Mr. President, regulation of parking facilities is but one tool available to the Administrator of the Environmental Protection Agency to achieve and maintain air quality standards. Authority to require permits governing the construction and location of facilities which generate vehicular traffic is another tool unaffected by this amendment. EPA's authority to regulate programs to develop mass transit, implement exclusive bus and car pool lanes, and encourage car pooling are also unaffected by this narrow amendment.
And, equally important, Mr. President, while EPA may not be able to administer a program regulating parking lots between now and June 30, 1975, a long range authority to do so is unaffected by this limitation.

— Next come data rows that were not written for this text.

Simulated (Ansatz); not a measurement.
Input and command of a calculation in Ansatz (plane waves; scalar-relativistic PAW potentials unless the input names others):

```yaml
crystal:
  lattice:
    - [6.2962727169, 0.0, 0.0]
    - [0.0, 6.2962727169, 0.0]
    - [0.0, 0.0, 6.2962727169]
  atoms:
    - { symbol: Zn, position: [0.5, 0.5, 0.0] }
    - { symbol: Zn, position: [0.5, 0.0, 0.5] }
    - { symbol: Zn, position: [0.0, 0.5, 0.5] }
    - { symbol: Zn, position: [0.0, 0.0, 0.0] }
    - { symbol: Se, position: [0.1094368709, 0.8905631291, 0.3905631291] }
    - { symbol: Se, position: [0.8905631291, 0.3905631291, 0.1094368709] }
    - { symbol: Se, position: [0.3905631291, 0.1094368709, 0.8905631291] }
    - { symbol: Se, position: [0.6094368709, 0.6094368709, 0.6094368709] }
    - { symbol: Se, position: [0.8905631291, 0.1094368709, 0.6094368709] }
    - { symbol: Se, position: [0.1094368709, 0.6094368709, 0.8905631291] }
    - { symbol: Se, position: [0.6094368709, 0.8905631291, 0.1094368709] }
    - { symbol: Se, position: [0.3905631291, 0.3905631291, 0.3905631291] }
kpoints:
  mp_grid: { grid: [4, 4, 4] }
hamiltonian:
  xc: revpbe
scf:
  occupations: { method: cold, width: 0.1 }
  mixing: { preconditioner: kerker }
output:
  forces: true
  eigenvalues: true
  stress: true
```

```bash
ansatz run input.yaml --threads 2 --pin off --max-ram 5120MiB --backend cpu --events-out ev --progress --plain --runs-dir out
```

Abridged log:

Mr. President, the Senate has repeatedly expressed its will on the issue of clean air. The Clean Air Act of 1970 began in this body. Now in the waning hours of the 93d Congress, we are once again confronted with a gun at our head by the House Appropriations Committee.
I see no reason to take the time of my colleagues from other vital issues and to endanger the livelihoods of thousands of Americans dependent on this appropriation to provoke a confrontation with the other body on a matter the effect of which is de minimus.
Mr. President, my willingness not to press this matter and to permit this conference report to go to the President should not be construed by anyone as condoning the process which generated this amendment in the first instance. No matter how insignificant, this amendment is still legislation on an appropriations bill and is therefore unacceptable. The principle remains the same; only the circumstances which we face in the last hours of this Congress change the results.
The House Appropriations Committee has repeatedly utilized the appropriations process to attack and undermine the environmental regulatory process. For 3 years this appropriations bill has been accompanied, in the House, by either report language or legislation the effect of which is to try to amend substantively Federal environmental law. This process must stop.
I serve notice on the Senate that I will make every effort in the future to see that we are not again confronted, through the back door, with this kind of devious, uncalled for, ill-advised effort such as we see today.
Mr. President, the Subcommittee on Environmental Pollution is committed to review Federal environmental statutes. That review will continue next year. We will examine EPA's regulations on parking lots which are tentatively set aside by this language as well as EPA's regulations of shopping centers, sports arenas, highways, airports, and other facilities which are not affected by this amendment. By mid-year next year, we should be in the position to make recommendations to the Senate. I assure my colleagues that our recommendations will be based upon public hearings, public participation, and full legislative process.
Mr. BAKER. Mr. President, I have listened with interest to the statement of the very able chairman of our Public Works Subcommittee on Environmental Pollution and to his colloquy with Senator McGee, the able chairman of the Appropriations Subcommittee that is responsible for this bill. I agree fully with Senator MUSKIE's opposition to the inclusion of language in H.R. 16901 that would limit EPA's authority to spend funds on parking regulations under the Clean Air Act. As the ranking minority member on the Public Works Committee, I believe that the rationale for this position and the interpretation of the amendment's effect are definitively set forth in the statements and colloquy of Senators MUSKIE and McGEE.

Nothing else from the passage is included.